Friday, September 10, 2010

UGH - It's Back To School Lunches

It's back to school time! Since most of the states have started their new school year, I feel compelled to comment (if you know me, you know I rarely make just ONE comment) about the dilemma of whether to pack lunch or buy from the cafeteria. My oldest child is in college and my youngest is in second grade so I have been facing this dilemma for what seems like forever! My biggest gripe is that if my child buys lunch from the cafeteria I should not have to worry about the choices he makes because the school should be following the guidelines.  It should be healthy, no matter the combination chosen.

School lunch programs should follow The U.S. Department of Agriculture guidelines (remember when we had to learn in school many moons ago the Food Pyramid?) if the school is federally funded. While the USDA does require that the meals meet certain nutritional standards, schools choose the specific foods. This should be a no-brainer, right?  As usual, things are never that easy.  While it is more economical for the most part to purchase a school lunch (ours is $2.00 average depending on what grade child is in) vs. packing a lunch, parents really need to study the school menu.

According to a article, a school breakfast fares pretty well compared to a school lunch. The not so surprising fact is that many schools are not complying with the guidelines. And you better do a double take of the menu if your child attends a private school where more than likely that school is not receiving federal funding for it's food program. Basically, no federal funding means no rules for nutrition.

My school system does an ok job with the lunch menu and they have received the USDA Gold Award in the HealthierUS School Challenge. There is no frying anymore, only baked which is a step in the right direction. Gone also are the white rolls having been replaced with wheat rolls. They still have chocolate milk which tends to have the same amount of sugar as a canned soft drink. Check out my good friend Jamie Oliver's stats (ok, in my mind we are best buds and have a passion for the same things) and read about his Food Revolution.
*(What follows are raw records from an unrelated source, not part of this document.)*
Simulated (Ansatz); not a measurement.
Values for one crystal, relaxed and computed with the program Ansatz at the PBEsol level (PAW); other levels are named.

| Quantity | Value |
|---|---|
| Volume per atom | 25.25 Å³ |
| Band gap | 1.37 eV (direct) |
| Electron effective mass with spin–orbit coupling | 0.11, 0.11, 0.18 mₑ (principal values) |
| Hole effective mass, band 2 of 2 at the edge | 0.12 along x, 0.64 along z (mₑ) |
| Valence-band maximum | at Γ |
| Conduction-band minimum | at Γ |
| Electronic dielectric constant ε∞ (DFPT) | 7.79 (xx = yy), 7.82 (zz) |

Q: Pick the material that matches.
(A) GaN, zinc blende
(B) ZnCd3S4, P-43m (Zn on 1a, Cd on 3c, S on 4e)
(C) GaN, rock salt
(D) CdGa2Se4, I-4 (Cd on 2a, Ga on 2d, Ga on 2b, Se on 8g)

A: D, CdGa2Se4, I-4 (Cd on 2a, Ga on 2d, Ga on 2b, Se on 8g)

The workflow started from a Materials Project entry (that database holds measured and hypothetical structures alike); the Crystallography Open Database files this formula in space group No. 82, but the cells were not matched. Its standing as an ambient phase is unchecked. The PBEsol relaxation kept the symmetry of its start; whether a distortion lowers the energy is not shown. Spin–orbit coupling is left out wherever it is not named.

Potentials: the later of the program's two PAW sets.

Our school menu seems to be on a four week rotation and there is one particular lunch I cringe over, so much so that I am seriously thinking of making an appointment with the Director of Dietary to discuss it. Let's just say that my child chose pizza, mashed potatoes and a roll for his lunch! Don't even get me started that elementary kids can also get extras via ala carte if they have extra money! I found this out when my child was collecting all the loose change around the house to support his ice cream addiction! Parents are none the wiser either and must notify the school that their child not be allowed to purchase ala carte. Another slap in the face is the menu at the high school but that would take another post on its own!

In short, parents need to be proactive in lunch programs and discuss with their child what the better choice is  for their meal. Make that appointment with the school cafeteria manager and district dietary director.  Visit school and have lunch with your child to see what is being served (added bonus is your child will love having you as a guest).   Help our children lead healthy lives with healthy choices.


  1. Oh child does not buy school lunch. It's vile. And the breakfasts are so much worse, packaged waffles, or sugary cereal with vanilla And that's the word your school lunch staff should use when less than optimal choices are made! If I'm at the school I insist that the kids get at least one thing from the fruit/vegetable cart. No one has dared to stop me yet!

    In my very humble opinion, there are so many low-income families receiving free or reduced price lunches that the quality of the meals has come down to reflect this. I see that most of the kids who come from parents who are in a better place financially, bring their own lunch.

  2. Marianne, studies have shown that those on free and reduced meals are heavier than their classmates who bring lunch. In my school system alone, 51% of our students are receiving free or reduced meals this new school year due to our economy. School should be the one place they are able to get a nutrious meal. Bravo to you for encouraging the healthy choice!

  3. Excellent advice! We have talked with our daughter over and over about making that good choice. Usually she does... but arrived to the car the other day with some sort of lemonade slushie... lunch? I don't think so!

  4. Thanks for invitin me on foodbuzz!

    and its great to see yr site ... very tasteful and ... yummy lookin!

    come visit mine sometime too :) i am all the way from singapore ... but hey our island got featured in this season's top chef!

  5. This has always been a dreaded topic - hasn't it. My senior year in high school (many years ago) I sufficed with a soft pretzel and a diet pepsi. It was better than the alternative! LOL

  6. I completely agree with you. Parents are completely in the dark when it comes to school lunches (although we ate them, too and should remember how bad they were). I think Jamie Oliver did a lot with his tv program to wake us up to the problems. Kids are taste motivated and could care less whether or not they are eating good for them foods.

  7. I let my kids decide but if they eat from the cafeteria I'm armed with healthy after-school snacks. I'm happy to report they prefer homemade over the cafeteria. As for adhering to the USDA guidelines---it's a joke. My son came home with an announcement from the school offering breakfast. The cold cereal selection included Fruit Loops and Frosted Flakes, "both these cereals provide a serving of whole grains."

    Choke. Laugh. Cry. Seriously? one point the ingredients were probably harvested from some Monsanto corporate farm field in a substrate of seriously treated soil. There really ought to be a common sense disclaimer. Sweets aren't bad but they ought not be disguised as healthy and wholesome!